Siudmak here adopts one of the tenets of the Surrealists, more particularly Dal.. Why Dal., when, for instance, Magritte’s ideas often announce Siudmak? Because Dal.’s technique is strikingly more beautiful, because his premeditated classicism results in shock effects which reveal the strength of the ideas and the hallucinatory presence of the impossible. He wants a painting to be a “hand-made colour photograph” of what is in his mind. Andr. Breton can be quoted again: “It is probably because, through painting or other media, the author is able to reproduce, to give an external existence to internal objects the pressure of which he so painfully experiences, that he can to a large extent save himself from succumbing to the tyranny of these objects and falling into actual psychosis” (Le cas Dal.).

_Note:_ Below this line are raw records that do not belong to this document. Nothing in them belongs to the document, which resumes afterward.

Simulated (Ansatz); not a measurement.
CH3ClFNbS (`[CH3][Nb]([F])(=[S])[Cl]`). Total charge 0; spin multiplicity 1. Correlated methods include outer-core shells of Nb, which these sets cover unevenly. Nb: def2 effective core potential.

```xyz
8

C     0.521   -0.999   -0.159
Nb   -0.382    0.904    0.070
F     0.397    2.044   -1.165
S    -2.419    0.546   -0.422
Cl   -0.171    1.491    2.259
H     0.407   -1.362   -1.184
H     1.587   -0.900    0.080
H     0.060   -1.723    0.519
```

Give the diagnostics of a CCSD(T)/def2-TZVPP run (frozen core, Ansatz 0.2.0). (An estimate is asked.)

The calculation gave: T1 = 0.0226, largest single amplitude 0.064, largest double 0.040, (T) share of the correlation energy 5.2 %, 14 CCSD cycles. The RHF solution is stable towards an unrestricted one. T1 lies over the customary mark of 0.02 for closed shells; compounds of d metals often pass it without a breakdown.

Another common ground of Siudmak and Dal. is what the latter has called, somewhat loosely, “paranoid-critical activity”. As a matter of fact, this phrase, which recalls the Surrealists’ attraction to psychoanalysis and delirium, implies a serious distortion of their method. Limits are set to chance and to the powers of the Unconscious, and a new importance is given to interpretation and intellectual construction, both being placed, somewhat arbitrarily, under the banner of paranoia. Dal. writes: “The paranoid critical activity no longer considers surrealist phenomena and images as separate entities but as coherent patterns of systematic and significant relationships” (La conqu.te de l’irrationnel).
It is not for us to decide whether Dal. has ever been paranoid. Siudmak clearly is not. But he is fond of conceptual structures and allegories: through his use of composition, he gives his work a ‘second’ meaning, sometimes a ‘third’ one through the title, and even a ‘fourth’ one when the painting is used to illustrate the cover of a novel, on which he thus opens new perspectives.
As we all know, science fiction is political: it concerns us all, jointly and severally. Science fiction is also cosmic: we are reminded of the truth that man is not the master of the world, that he is forced to confront what is non-human inside and outside himself. Perhaps science fiction is tragedy in a modern guise. Tragedy, Jean Giraudoux said, is “the proclamation of a bond between mankind and a fate superior to man’s fate”. Instead of the ancient gods, the Moirai, The Parcae and Fate, we have bombs, machines, mutants, aliens, robots, time-traps, and all of the ‘possibles’; that our imagination can dream up, as long as they have not been developed by our intellect. Nor should we forget their forerunners: the living dead, monsters, ghosts, demons, sorcerers. The writers of today are readers of Dick, Herbert or Jeury, not of Sophocles, Shakespeare or Racine. Many of them use humour in the Sheckley manner, which is clearly compatible with tragedy. Science fiction is informed by the anxiety of modern times, and Siudmak creates beauty out of this anxiety.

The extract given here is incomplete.